Gov. Rick Scott on Thursday signed a bill known as "Legacy Florida" that opens a tap of cash to help restore the Everglades, the state's natural springs and Lake Apopka.
The measure (HB 989), which was a priority of legislative leaders and had the support of conservationists, could annually set aside more than $250 million for restoration work. The money will come from funds that voters designated in 2014 to manage and preserve state lands and waters.
"I want to thank the Florida Legislature for fulfilling the promise I made to create a dedicated source of funding to restore the Florida Everglades," Scott said in a prepared statement.
The release from Scott's office also noted that the governor will hold ceremonial bill-signings across the state in the coming weeks.
"The Legacy Florida program will allow us to provide clean water to Florida's growing population and will aid us in completing the decades-long restoration of the River of Grass," House Speaker Steve Crisafulli, a Merritt Island Republican, said in a statement.
The money for the work will come from the state's land-acquisition trust fund, which is used to carry out a 2014 constitutional amendment that requires a portion of documentary-stamp taxes to be set aside for land and water buying and preservation.
Conservationists considered the Legacy Florida measure their biggest accomplishment of the 2016 legislative session and hope that lawmakers will continue to carve out money from the voter-backed amendment for other priorities.
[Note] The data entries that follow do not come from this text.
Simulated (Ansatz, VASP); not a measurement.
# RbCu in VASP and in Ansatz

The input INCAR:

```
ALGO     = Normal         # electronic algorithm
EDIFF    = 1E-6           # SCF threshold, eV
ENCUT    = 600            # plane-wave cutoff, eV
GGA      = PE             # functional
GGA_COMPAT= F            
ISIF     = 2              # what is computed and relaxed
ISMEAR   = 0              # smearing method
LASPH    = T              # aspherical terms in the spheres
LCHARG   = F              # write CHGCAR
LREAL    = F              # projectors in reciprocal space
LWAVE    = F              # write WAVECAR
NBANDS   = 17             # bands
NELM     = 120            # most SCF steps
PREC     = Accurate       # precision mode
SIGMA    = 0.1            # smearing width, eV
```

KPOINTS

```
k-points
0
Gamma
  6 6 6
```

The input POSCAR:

"I like the idea of earmarking. If we could just get a generous earmark for land conservation, then we will have finally achieved exactly what the voters wanted," said Eric Draper, executive director of Audubon Florida. "But the voters certainly wanted the Everglades. That was in the first line of the amendment."
The funding doesn't address issues such as water problems in Northwest Florida's Apalachicola Bay or in the northern Indian River Lagoon in Brevard County, where "brown tide" problems have resulted in thousands of fish dying. But it is expected to help areas such as the St. Lucie and Caloosahatchee estuaries that have been harmed by polluted water releases from Lake Okeechobee.
Incoming Senate President Joe Negron, a Stuart Republican who sponsored the Senate version of the Legacy Florida bill, said the measure "will bring much needed relief to our community and others impacted by water releases from Lake Okeechobee."
The Everglades work is expected to draw more water from Lake Okeechobee to the south, away from the St. Lucie and Caloosahatchee estuaries.
In February, Scott signed an executive order that declared a state of emergency for counties --- Martin, St. Lucie and Lee --- impacted by discharges from Lake Okeechobee.
State Affairs Chairman Matt Caldwell, R-North Fort Myers, and Rep. Gayle Harrell, R-Stuart, sponsored the bill in the House.
Under the Legacy Florida plan, the state will designate up to $200 million a year to the Everglades, $50 million annually to the springs and $5 million a year to Lake Apopka, which environmentalists consider the state's original polluted lake.
Under the bill, the Everglades and Lake Apopka funding will run until the 2025-2026 fiscal year. No end date has been attached to the springs funding.
The measure was the last bill approved before the session ended March 11, getting near-unanimous support.
The House initially sought to limit Legacy Florida to the Everglades, where projects have already been identified through the Central Everglades Planning Project, the Comprehensive Everglades Restoration Plan and the Northern Everglades and Estuaries Protection Program.
But some key senators have long pushed for springs projects. Negron has said he expects the Department of Environmental Protection to provide lawmakers with a ranking of springs projects next year.